Point of View: Cutting ties with some friends can be hard, beneficial

By Amanda Earp
Copy desk chief

I have learned something over the years through my past friendships and relationships: sometimes you need to cut all ties with someone.

This probably sounds extremely mean and makes me seem like a horrible person, but hear me out.

My senior year of high school and freshman year of college I was “friends” with this guy who was constantly making promises he would not keep (especially about me and him being together).

Me, being young and naïve, believed every single one.

He would walk in and out of my life in dramatic fashion and for some reason I always allowed it, accepting every excuse he gave me and believing every “I won’t do it again.” He had had a hard life and I would chalk every lie he told up to that fact.

Eventually, I got tired of him always expecting me to be there for him. I came to the conclusion that “If he was never there for me, why should I be there for him?”

During my freshman year of college, he called me one day, after we had not spoken in a few months, asking me to meet him to talk. I reluctantly agreed.

After listening to his endless apologies and how much I meant to him, he said he had to go but wanted to get together the next day.

I told him one thing before I left, “If you don’t plan on staying in my life, I don’t want to talk to you again.”

I’ve yet to see or speak to this guy again and I could not be happier. It has been so relieving to not have him in my life.

It also changed my perspective on a lot of things. My life went from being dramatic with him in it to completely drama-free without him. I am definitely better off without him in my life.

He is not the only person I have cut out of my life.

I have had multiple friends who would lie about things, were extremely dramatic about everything and I could not rely on, even though I was always there for them.

To put it bluntly, these types of friends are not worth the effort and I do not need them in my life.

Think about it. Why would you want to be friends with someone if you cannot believe anything they tell you?

Why would you want to be friends with people who think they are the center of the universe and everyone should revolve around them?

Why would you want friends you cannot count on, even though you go out of your way to help them? You shouldn’t.

Personally, I do not have the time for people like that. So what I have done is stop talking and hanging out with these people.

Currently, I have a friend going through a situation where my advice to her has been to cut a few of her so-called “friends” out of her life.

These “friends” have been treating her poorly, lying to her and doing things behind her back.

Unlike me, she is a nice person who does not like people being mad at her.
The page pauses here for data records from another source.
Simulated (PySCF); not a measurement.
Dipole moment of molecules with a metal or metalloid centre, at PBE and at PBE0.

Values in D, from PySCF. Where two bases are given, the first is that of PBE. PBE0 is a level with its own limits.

I keep telling her that real friends would not act this sketchy and that it is OK to cut these people out of your life.

See, what may seem like a bad thing actually isn’t. By taking these people out of the equation you will be making your life a lot better.

Life will be less dramatic, less stressful and you will be surrounded by people who care about you, not just someone who pretends to.

Amanda Earp is a journalism graduate student from New Waverly and the copy desk chief for the Lariat.